Mr. Tsvetkov, thank you for writing this book and Human vs. Machine, Part 1.
Lyudmil Tsvetkov Lyudmil Tsvetkov 1/8/2018 01:53
Probably I am the only one still finding this thread, but I like to actively participate in the discussions involving chess knowledge, so here one more small contribution.
'The Secret of Chess' has a notion, called 'central bind', 2 pawns on c4 and e4, or d4 and f4, in the middlegame, from white's point of view(that would make c5 and e5, or d5 and f5 black pawns), are considered a substantial asset and due a nice bonus.
Below a position from one of Fischer's games:

This stems from Fischer-Hamann, Nathania 1968.
What is the correct/best move to play? A single move is winning.

Well, there are 2 realistic captures on c3, 18. Nc3 and 18. bc3. Which one is stronger and why?
Stockfish strongly prefers Nc3, as it develops a piece, but actually this only leads to a draw. The correct move is bc3, capturing towards the center, and after 18...Bb7(natural development) 19. c4, white has a powerful bind upon the d5 square and should win the game. (my central bind notion, c4 + e4 white pawns)

I have closely analysed this position with the help of top engines and a lot of statistical tryouts, and white is indeed winning. The alternative position, arising after the Nc3 capture, only leads to a draw, also closely analysed by me.
So that, the central bind term seems to be a very effective concept indeed, and extremely frequent in game play.
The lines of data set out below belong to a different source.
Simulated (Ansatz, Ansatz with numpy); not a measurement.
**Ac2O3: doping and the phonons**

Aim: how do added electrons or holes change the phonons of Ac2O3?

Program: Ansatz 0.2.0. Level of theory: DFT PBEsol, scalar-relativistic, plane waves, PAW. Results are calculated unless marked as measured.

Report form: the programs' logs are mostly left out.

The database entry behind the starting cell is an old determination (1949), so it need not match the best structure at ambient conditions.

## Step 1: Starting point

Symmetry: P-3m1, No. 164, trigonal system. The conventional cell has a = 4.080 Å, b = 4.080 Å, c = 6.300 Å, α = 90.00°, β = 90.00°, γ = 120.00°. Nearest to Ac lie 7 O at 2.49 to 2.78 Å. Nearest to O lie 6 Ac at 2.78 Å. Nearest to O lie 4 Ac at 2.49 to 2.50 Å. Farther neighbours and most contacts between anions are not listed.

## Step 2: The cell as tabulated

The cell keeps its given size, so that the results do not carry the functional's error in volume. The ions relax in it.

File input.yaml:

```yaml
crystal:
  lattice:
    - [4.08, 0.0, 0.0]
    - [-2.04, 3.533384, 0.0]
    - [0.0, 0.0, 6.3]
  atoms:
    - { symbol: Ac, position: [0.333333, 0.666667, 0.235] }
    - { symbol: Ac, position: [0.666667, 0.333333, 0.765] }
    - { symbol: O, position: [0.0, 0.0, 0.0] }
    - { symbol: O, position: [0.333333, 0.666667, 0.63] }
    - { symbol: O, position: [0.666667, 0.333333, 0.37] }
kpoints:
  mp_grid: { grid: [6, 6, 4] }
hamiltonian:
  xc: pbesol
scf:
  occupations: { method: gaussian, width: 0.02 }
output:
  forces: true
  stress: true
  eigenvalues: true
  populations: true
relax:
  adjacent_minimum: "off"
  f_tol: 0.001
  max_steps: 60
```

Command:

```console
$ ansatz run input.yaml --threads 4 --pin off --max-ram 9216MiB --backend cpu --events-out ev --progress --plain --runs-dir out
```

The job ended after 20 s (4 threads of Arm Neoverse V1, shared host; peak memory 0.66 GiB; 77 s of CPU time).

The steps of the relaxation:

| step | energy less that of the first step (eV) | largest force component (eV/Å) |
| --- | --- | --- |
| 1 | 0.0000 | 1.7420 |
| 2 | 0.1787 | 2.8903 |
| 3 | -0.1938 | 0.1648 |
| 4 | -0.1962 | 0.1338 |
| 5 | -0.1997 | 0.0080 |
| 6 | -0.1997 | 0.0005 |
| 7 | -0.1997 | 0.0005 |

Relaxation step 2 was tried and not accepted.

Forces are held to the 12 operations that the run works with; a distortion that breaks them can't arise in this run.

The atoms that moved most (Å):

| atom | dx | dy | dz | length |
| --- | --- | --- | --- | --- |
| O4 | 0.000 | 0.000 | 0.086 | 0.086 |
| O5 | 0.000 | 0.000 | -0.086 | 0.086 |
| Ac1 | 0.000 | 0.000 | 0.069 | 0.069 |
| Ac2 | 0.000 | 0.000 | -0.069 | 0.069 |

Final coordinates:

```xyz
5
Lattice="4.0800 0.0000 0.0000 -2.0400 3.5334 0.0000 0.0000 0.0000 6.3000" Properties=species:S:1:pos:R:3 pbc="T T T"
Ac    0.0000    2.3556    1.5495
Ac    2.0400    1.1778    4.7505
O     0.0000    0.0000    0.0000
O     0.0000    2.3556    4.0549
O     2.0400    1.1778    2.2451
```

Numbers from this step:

Ok, theoretically, the bc3 and then c4 plan loses 2 tempos. In that time, white could have played Nc3 and developed/activated one more piece. Is it possible that a central bind is worth more than 2 full tempos?
For me, the answer is clear, the point is for readers to understand that, actually, it is very important to take a bit more scientific approach to chess, as every single parameter, static or dynamic, counts very much, even as low as a couple of centipawns.
Lyudmil Tsvetkov Lyudmil Tsvetkov 12/29/2017 09:01
Hi StefanHansen again.
Thanks for your interest.
Me using engine, while playing an engine? :) Well, excuse me, but this sounds very funny to me: top engines are NOT to be trusted, except in shallow tactical variations. I know engine play by heart, so I really don't need an engine to confront them. Of course, I will be avoiding positions of more open type.
Yeah, of course, it would be a great publicity, only thing is one can not do many things at the same time, and writing, every writer knows that, especially when you are trying to investigate untrodden paths, requires too much seclusion and concentration. Otherwise, you will simply be writing bad things or routine ones.
What do you think will happen, if a play a match against a top engine and perform well? I will not have a quiet minute in my day, as phones will be ringing, interviews will be requested and some official meeting too. Good-bye, book writing. If I don't perform well(everything happens with smaller number of games), then again not very good for publicity. Everything has its time, and it is not quite the time now for me to play official public matches.
Mine is more a laboratory work than anything else. But again, I do intend to match top chess engines at some point.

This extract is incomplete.